It’s Women’s History Month, and I am highlighting my female ancestors. My grandmother, Agnes Speck Cubbage, died when I was only six years old. These beautiful images of her, long before I was born, capture some of her personality.
My grandfather, Art Cubbage, was the photographer of his family. He wasn’t in many of the pictures – he was usually the one behind the camera. Art took pictures of his family and friends on holidays and at family events, but also around the house and yard. I have already written about his awesome slide collection (which was dated and labeled!). The black-and-white earlier prints were just as wonderful, although these were not labeled like the slides. While Art’s posed pictures of family in front of the Christmas tree were nice, it was his candid shots of his wife Agnes that I love the most.
I absolutely love this picture! These mundane, everyday shots of Agnes might seem unremarkable, yet I feel that I know her a little better through these images. Agnes’ expressions share so much about her.
I like this one because it shows their kitchen in New Providence in the 1950s. I remember visiting in the 1970s, but some things had been updated by that time. I wonder what she was saying when Art took this one.
This series of pictures isn’t labeled, but appear to be taken in their backyard in New Providence, probably in the 1950s. It looks like something happened after the first two shots and Agnes was going towards Art. This one really shows a more playful side … different from the posed pictures, and so many of the other candid shots of Agnes where she seems more serious.
Many of Art’s pictures are of Agnes doing everyday activities … cooking, drinking coffee, reading the newspaper. I love these snapshots of their life together.
This is one from the slide collection. It was double exposed with another image overlaying it towards the bottom. Even with that, I like her seriousness and expressive hands while she is talking. Again, I would love to know what she was talking about.
This serious picture of Agnes was with a series of images of her and sons Corky and Jeff, where they appear to be on a boat trip. I love this picture too!

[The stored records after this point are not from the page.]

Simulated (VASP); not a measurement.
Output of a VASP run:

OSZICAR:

Another picture of everyday life … talking on the phone. I can remember where the phone was in the hallway, as well as the one-piece table and chair by the phone (some call it a “gossip chair”). I like the glimpse of their bedroom in the background too.
Even in this posed shot, I love Agnes’ expression and the way her sons, Corky and Jeff, are looking at her.
A more serious, pensive picture of Agnes. The red lipstick is a contrast to the simple housecoat.
I am so thankful for all of the pictures that my grandfather took, especially the ones of my grandmother. I wish I had seen them years ago so I could have asked him about them. Lesson learned … ask your family about pictures now so that we aren’t leaving it up to speculation years later!
As you research your family, go through any photos that you can find. Ask your living relatives about the people. Look for those everyday images of your ancestors’ lives.
Did you have an amateur photographer in your family? Do you have any favorite pictures of your ancestors?